As South Africans, we’ve inherited a phenomenal wilderness heritage. However, the majority of citizens in our beautiful country will never experience this, or grow to understand its value and love its unique diversity. Barred from our remaining wild spaces by prohibitive entrance fees, long distances across a variable country and gaps in communication, it’s unlikely that the average South African will ever know the thrill that an encounter with a lion brings (aside from when it is raiding livestock or considered an unwanted intruder outside its reserve fencing) or feel that deep sense of reverence for a sunset over an untamed land.
If a visit to the Kruger National Park or the Kgalagadi is a far-off dream or luxury, even more unlikely is the idea that most South Africans will ever dip their bodies below that blue expanse to experience our last great wilderness, the ocean. By this I don’t mean a quick frolic in the waves on public holidays, when South Africans crowd the beaches along our coastline in search of revelry and the joyous feeling of salt spray on their faces. I mean rather that for those who cannot hold their breath long enough to meet the ocean’s otherworldly creatures and who will never inhale from a SCUBA tank to prolong an encounter with a nudibranch, our oceans remain an intangible realm and their inhabitants, incorporeal creatures of an alien world.
So how can we, as marine conservationists, ever hope to achieve support for impalpable concepts like “marine protected areas”, closed seasons, bag limits and permits?

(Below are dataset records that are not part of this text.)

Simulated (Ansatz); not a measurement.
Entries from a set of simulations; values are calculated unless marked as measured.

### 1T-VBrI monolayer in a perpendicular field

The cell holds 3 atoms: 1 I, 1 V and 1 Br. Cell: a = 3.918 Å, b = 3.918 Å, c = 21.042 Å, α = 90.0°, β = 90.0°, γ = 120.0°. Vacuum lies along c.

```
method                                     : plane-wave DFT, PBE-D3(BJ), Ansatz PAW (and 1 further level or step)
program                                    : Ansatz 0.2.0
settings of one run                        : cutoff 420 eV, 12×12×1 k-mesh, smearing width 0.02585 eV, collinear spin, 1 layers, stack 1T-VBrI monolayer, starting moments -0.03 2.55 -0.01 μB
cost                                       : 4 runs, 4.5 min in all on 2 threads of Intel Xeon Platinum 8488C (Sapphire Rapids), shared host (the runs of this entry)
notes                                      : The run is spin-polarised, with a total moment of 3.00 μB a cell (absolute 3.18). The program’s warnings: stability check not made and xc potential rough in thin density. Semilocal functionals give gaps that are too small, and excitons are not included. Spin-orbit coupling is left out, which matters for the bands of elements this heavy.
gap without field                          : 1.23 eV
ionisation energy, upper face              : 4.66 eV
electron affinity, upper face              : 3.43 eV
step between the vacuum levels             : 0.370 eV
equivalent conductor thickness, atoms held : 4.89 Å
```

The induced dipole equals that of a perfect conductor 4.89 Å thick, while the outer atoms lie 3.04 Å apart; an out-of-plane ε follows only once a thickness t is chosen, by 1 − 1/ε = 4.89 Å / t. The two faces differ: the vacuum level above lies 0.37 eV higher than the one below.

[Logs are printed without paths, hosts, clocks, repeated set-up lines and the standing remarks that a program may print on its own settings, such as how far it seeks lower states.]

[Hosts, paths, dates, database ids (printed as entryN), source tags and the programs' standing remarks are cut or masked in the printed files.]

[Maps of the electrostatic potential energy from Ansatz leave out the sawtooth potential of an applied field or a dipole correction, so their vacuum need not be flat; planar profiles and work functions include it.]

My thinking has, of late, been directed around how it is that we achieve conservation messaging. You see, the False Bay BRUV project has opened up, aside from its scientific pertinence and management implications, a role for scientific videos in education and marine awareness that I’d previously had trouble convincing people would necessarily work! The charm of False Bay’s fishy locals has endeared a wider audience than I thought possible to the bay and its diverse marine inhabitants.
Musing on the idea of where exactly BRUVs slot into the realm of awareness, I’ve considered certain ideas. Firstly, BRUVs, rather than showing what is missing from or wrong with an ecosystem, tend to make tangible what is left in an area. Of course, we use the data from BRUVs to extrapolate what species we have not picked up (whether that be the result of the technique itself, or the conservation status of the species in question) but from a public awareness point of view, the videos communicate interesting species and behaviours in the wild that people might not otherwise see for themselves.
Sometimes, in an age where the dissemination of news via media channels is astoundingly rapid and the quantity of news we receive on a daily basis mind-boggling, differentiating your message is key to reaching an otherwise desensitized audience. Of course, the horrifying truths of environmental challenges need to be communicated – shark finning, for instance, is a complex problem that should not be trivialised in its communication to a public audience.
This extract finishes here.